When I look in the mirror to comb my hair / I see your face just a smiling there
Don’t you immediately think of all the bad bosses you’ve had to try and make happy in your life?
As this guy who has a sociology degree threatens the woman on the other end of this call that he is willing to sit on hold until the end of time if that’s what it takes to get his boss’s flight bumped to first class, do we think he is envisioning his boss’s smiling face? Btw, how does staying on hold work as leverage to get your flight upgraded? Does being on hold cost a company money? That makes a certain amount of sense.
Nowhere to run baby …
We get a sudden split-screen montage of other overwhelmed assistants answering their phones to ensure their respective bosses they are coming. Including one guy who is having intercourse with a woman (we only see her leg over his shoulder) and who grunts into his cellphone that he is also “coming.”
Nope. This is the guy we see after the sexing guy. He is telling the girlfriend of his boss that he (the boss) is breaking up with her and she needs to get out of his apartment by 6 p.m. that evening. I did not want to show you the having sex guy, even though I’m glad(?) the guy they cast for that scene was not some ripped stud. Just a guy with a guy body.
The corniness of the scene plays oddly against the conservative nature with which they shot it (again, just the lady’s leg is all we see of her). But that turns the woman (assuming it’s a woman) into a prop. Which is an odd place to pull your audience into for a toss-off joke.

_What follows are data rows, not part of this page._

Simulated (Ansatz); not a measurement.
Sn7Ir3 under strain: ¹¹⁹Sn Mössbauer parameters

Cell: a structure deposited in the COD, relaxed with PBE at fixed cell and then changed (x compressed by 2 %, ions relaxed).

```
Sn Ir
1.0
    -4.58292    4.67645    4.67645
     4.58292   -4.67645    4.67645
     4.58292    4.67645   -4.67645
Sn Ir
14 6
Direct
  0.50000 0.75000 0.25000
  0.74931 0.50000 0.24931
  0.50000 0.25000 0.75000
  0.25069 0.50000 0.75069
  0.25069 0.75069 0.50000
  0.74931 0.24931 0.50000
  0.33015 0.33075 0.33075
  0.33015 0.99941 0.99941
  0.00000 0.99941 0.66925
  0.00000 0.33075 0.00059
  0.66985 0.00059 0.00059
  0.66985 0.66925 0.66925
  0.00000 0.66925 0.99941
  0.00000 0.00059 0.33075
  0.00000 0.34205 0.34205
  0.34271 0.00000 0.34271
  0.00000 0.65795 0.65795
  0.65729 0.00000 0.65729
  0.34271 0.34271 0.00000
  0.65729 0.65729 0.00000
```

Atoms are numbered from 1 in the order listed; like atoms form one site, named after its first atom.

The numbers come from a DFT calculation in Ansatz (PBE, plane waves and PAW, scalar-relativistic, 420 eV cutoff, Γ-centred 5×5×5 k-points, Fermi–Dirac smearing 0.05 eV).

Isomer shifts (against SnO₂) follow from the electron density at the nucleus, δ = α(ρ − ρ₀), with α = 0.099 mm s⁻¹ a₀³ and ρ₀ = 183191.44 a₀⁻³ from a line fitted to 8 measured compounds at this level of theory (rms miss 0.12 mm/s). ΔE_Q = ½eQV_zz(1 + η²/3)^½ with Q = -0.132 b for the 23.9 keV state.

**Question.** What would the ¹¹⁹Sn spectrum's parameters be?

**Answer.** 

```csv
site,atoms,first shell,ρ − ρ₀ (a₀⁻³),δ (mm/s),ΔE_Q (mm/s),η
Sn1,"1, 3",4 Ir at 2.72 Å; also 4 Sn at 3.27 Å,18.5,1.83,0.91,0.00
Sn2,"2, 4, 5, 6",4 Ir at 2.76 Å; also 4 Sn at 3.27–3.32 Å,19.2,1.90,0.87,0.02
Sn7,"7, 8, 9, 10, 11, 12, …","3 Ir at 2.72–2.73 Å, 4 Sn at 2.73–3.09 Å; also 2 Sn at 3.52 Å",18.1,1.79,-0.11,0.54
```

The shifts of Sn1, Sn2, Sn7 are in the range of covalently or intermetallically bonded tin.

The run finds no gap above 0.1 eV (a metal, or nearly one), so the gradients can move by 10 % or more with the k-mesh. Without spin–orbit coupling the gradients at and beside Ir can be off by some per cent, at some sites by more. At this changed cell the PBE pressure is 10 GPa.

Again, proceeding along with our montage and songsposition™, we get some clever editing. But when the clever editing is used to set up and deliver a warm piss joke, it all rings off. Now, while I didn’t want to show you the Coming Coitus guy, I do feel the responsibility to inform you that if your pee sample is real pee, you need to keep it chilled:
In this case, my hope would be the challenge of reheating it is not yours to bear. But if the pee in your sample is artificial, you should be okay keeping that bad boy at room temperature. And you know what, I probably should have gone incognito to Google that. Shit. I do hope I get to meet my secret digital avatar someday. Going to be an interesting dude, for sure.
But hey, the song is wrapping up, so the montage needs to as well. We conclude with the lyric “end of the day,” where every single assistant in New York leaves work at the same time, happily going home to not work.
But we’ve already established earlier in the montage that their bosses can and do terrorize these poor people 24/7 (including during sexy time), so I’m not certain why everyone is acting like school just let out for summer.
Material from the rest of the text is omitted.